But no consensus emerged about which indicators to use during a working dinner of the finance ministers and central bankers, a diplomatic source said.

China remained reluctant to agree to certain indicators under consideration, but there was no united front among emerging nations on the issue, said the source, who attended a working dinner.

"There is no consensus, but there is pressure from a majority for the adoption of a package of global indicators," said the source.

"There are three options: either the whole package is adopted, nothing is adopted, or try to reach a compromise along the lines of main and secondary indicators, or even those which enter into force immediately and others later."

A series of four indicators are under discussion.

Two measure imbalances within countries: the public deficit and debt, plus the level of private savings.

The other two measure external imbalances: the current account balance or trade balance, or foreign currency reserves or real exchange rates.

"China is reluctant, it prefers the trade balance to the current account balance," which is favoured by other countries, said the source.
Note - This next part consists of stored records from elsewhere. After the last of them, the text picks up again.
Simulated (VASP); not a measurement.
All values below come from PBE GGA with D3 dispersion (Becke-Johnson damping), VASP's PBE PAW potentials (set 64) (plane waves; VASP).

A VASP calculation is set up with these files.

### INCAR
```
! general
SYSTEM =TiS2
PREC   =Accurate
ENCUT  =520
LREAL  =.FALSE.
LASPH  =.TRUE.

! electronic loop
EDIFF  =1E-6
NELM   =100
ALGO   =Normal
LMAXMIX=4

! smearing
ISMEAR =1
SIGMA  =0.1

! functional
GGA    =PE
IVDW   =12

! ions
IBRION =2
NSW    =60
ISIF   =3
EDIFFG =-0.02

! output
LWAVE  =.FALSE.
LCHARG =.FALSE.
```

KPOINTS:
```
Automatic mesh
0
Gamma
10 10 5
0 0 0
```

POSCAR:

China is traditionally hostile to currency indicators as it has accumulated huge foreign currency reserves and the yuan is not freely convertible.

China last year resisted a US proposal to stabilise current account balances by setting a four-percent cap on countries' deficits and surpluses.

The United States and other Western powers accuse China of holding down its currency to boost Chinese exports. China denies any such manipulation, blaming the imbalance on structural problems in its trade partners' economies.

But Sarkozy said Friday that China had accepted to host a seminar on exchange rate policy in its southern city of Shenzen at the end of next month.

There was no "emerging nations front" on the indicators, however, said the source.

"India and Indonesia were supportive of the entire list," as was Germany, which has also often been reluctant to support measures that would take aim at its huge trade surplus, said the source.

Speaking on behalf of the "BRICS" group of top emerging nations -- Brazil, Russia, India, China and South Africa -- Brazilian Finance Minister Guido Mantega said they prefer the trade balance to the current account balance as an indicator.

Sarkozy has vowed to reform the world monetary system and commodities markets during his year at the G20 helm, saying he aims to defend poor economies from currency and trade turbulence.

France and others have also talked of trying to curb the dollar's supremacy as the world currency of reference. The US delegation says it wants to focus more on the effect of volatility in capital flows between countries.